COMP3430 / COMP8430 Data wrangling
Lab 3: Blocking for Record Linkage
Objectives of this lab
● Today’s lab is the first in a series of five labs during which we will gradually build a complete record linkage system.
● We will provide you with basic Python skeleton modules and over the next few labs you will be asked to complete the different components of the modules.
● Completion of the blocking module of the overall system.
Outline of this lab
● Understand how the record linkage (RL) program works
● Explore and implement different blocking techniques
● Evaluate blocking performance
● Summary
Preliminaries
● Before you begin, aim to review lectures 13 and 14 if you have not already viewed them.
● For the record linkage (RL) program we provide you with a set of basic Python skeleton modules and set of data sets.
● Download the comp3430_comp8430_reclink-lab-3-6.zip archive from Wattle.
● Create a folder for the program in your machine and extract the code and data sets there.
What is blocking?
● This week we focus on implementing different bocking techniques.
● What is the main aim of blocking?
● Can you run the RL process without blocking?
Implement different blocking techniques
● Before we start let us have a look how simple blocking, Soundex, and the SLK-581 methods works.
● In simple blocking records are placed into different blocks based on the value of a chosen blocking attribute (or attributes).
● In Soundex blocking records are placed into different blocks based on the Soundex value. For a full description of Soundex, see lecture 14.
● In SLK-581 blocking we group record based on their SLK-581 identifier. SLK-581 is made up of four elements, including three letters from family name (surname or last name), two letters from given name (first name), date of birth, and gender.
Implement different blocking techniques
● Compute Soundex codes for and Queen Elizabeth II.
● Compute Soundex codes for your first name and last name.
● Compute SLK-581 for and Queen Elizabeth II. Use their publicly available personal details for computing these.
● Compute SLK-581 for you.
Soundex example
Soundex algorithm
1) Keep first letter of a string
2) Remove all following occurrences of: a, e, i, o, u, y, h, w
3) Replace all consonants from position 2 onwards with digits using these rules:
b, f, p, v → 1 d, t → 3
m, n → 5
c, g, j, k, q, s, x, z → 2 l → 4
r → 6
4) Only keep unique adjacent digits
5) If length of a code is less than 4 add zeros, if longer truncate at length 4
Attribute value : Brian
1) Brian 2) Brn 3) B65 4) B65 5) B650
SLK-581 example
SLK-581 steps
1) Take the 2nd, 3rd, and 5th letters of a record’s family name (surname)
2) Take the 2nd and 3rd letters of the record’s given name (first name)

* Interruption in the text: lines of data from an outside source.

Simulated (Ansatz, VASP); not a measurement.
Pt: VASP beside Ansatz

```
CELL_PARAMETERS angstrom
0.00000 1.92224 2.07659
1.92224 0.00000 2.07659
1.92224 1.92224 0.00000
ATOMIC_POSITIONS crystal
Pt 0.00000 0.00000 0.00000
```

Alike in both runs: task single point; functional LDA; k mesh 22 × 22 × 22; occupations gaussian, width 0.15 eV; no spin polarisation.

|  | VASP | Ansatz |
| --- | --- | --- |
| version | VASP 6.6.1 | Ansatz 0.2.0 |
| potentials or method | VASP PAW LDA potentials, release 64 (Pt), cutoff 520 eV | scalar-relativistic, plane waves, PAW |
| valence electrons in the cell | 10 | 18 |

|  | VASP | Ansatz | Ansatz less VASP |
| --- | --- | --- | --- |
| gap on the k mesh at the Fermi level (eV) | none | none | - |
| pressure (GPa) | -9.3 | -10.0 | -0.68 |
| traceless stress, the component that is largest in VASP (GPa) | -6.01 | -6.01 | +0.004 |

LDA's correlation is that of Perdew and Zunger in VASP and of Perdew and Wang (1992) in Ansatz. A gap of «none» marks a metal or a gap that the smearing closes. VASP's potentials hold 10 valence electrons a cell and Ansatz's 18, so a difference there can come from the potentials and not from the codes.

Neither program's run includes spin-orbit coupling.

3) Take the day, month and year of the person, concatenated in that order (ddmmyyyy) to form the date of birth
4) Take the gender of the person (1=male, 2=female, 9=unknown)
5) If names too short use 2, if full name component missing use 999
Record : , 24 February 1967, male
1) chi
2) ri
3) 24021967
4) 1
5) chiri240219671
Understanding the RL program
● Have a look through the Python skeleton modules to get a feel for how it is structured and what the different parts are.
● First look at recordLinkage.py since this is the module that runs the complete process.
● Run recordLinkage.py as it is. It will use some of the provided data sets, and the functions already implemented. This will show you what the output for the different steps will look like.
● Once your program is working, apply it on the other, larger, data sets.
Implement different blocking techniques
● Now start looking at blocking.py and explore how the blocking functions work (inputs, return values, etc.).
● We have already provided one blocking function, simpleBlocking.
● Run the blocking step on the two small data sets using both noBlocking
and simpleBlocking.
● Now try to implement soundexBlocking and slkBlocking in the blocking module.
Questions to consider
● Can you see any difference in the number of blocks generated, the minimum, average, and maximum block sizes when you use different blocking techniques on the same data set?
● Which do you think are the best blocking functions and attributes for blocking?
● Can you come up with a list of criteria for good blocking keys based on the experiments you conducted?
● Extra tasks – see if you can implement canopy clustering or sorted neighbourhood blocking techniques.
Summary
● In this lab we implemented different blocking techniques and learnt how they can be used in the RL program.
● Make sure to complete any unfinished work in this module before you come to the next lab.
● In the next lab we will be looking at how different comparison functions work and how they can be used in the RL program.